We could write all of that in our journal. We could close it, and we could put it all away, and we could go about our day. That's reading the Bible in a way that is impersonal. It's factual. It's true, but it lacks the courage of walking in vulnerability with a personal Lord and Savior. Let me talk to you about how I think we should read the Bible personally. Let me start by just saying this. If you can't follow me here, you probably won't be able to follow me for the rest of the sermon, and maybe this is why just the first half of it is good.

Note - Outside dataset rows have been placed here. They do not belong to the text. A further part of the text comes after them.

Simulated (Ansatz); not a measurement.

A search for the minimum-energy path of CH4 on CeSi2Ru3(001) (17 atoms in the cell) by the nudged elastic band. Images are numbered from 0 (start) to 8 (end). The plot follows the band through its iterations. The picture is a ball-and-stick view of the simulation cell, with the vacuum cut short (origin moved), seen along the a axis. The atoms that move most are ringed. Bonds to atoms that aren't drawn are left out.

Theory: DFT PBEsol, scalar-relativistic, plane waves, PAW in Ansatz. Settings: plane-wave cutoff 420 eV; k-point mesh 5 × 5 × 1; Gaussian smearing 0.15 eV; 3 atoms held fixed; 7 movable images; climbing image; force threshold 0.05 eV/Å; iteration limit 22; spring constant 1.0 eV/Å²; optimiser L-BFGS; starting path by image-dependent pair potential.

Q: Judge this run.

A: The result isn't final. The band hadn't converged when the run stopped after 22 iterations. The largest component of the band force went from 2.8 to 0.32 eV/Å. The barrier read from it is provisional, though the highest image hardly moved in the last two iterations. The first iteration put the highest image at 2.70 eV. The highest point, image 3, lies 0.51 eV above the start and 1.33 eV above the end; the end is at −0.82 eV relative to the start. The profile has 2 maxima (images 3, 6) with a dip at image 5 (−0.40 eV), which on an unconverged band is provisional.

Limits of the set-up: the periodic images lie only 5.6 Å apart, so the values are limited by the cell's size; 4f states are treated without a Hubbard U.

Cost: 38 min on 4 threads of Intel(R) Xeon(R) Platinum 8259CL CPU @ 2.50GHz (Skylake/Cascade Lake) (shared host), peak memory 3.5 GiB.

We are all the woman at the well, every one of us. Jesus shows up at the well and says to the woman, "Go get your husband." She knew. It's the most tender place in her soul. For me, he showed up not at a well but after a football practice. I didn't have five previous husbands, but I was a liar, and I was a cheat, and I spent a lot of energy trying to take advantage of high school girls with low self-esteem, and I broke the law, and I was a drunkard, and I gave myself over to debauchery and sinfulness. I just did what everyone else was doing, and I did a pretty good job of it.

If you can imagine my energy not redeemed… I had just given myself over. By the grace of God, here's my well moment. By the grace of God, it wasn't working. I knew it wasn't. I could feel that that wasn't getting me what I thought it was going to get me. That's by the grace of God. My oldest will turn 13 next Saturday. We're officially into the teenage years. I'm looking forward to it. It's going to be awesome compared to like… "Get ready for those teenage years." I am ready for those teenage years. Let's go. I'm not scared. I know it's going to be confusing, but I'm not scared.

In that… Listen. It's by the grace of God that at 15, I'm going, "This doesn't work." I didn't become a Christian for another two and a half or three years, but I knew, "This isn't… When does this end? Where does this stop? Okay, I've tasted what the world has. It's lying to me." I became acutely aware. "I'm a liar. I don't just lie. I'm a liar. I cheat. I break the law. I am not a good person, and I have all the world says I need to be full and happy, and I am bankrupt and angry."

That was my well. When I read John 4, I want to remember that Jesus asked me some very specific questions about my heart, and I didn't have the answers. When I hear her say, "Give me this water," I want to remember when my heart knew there was something more, but I didn't know how to get it. I want to remember back to the over a year that I just went to church with Jeff, and I would hear about Jesus, and I would hear about what he could do, but I just couldn’t see it. I just couldn't grasp it because I had my own hurdles. I had my own doubts of whether or not he was good.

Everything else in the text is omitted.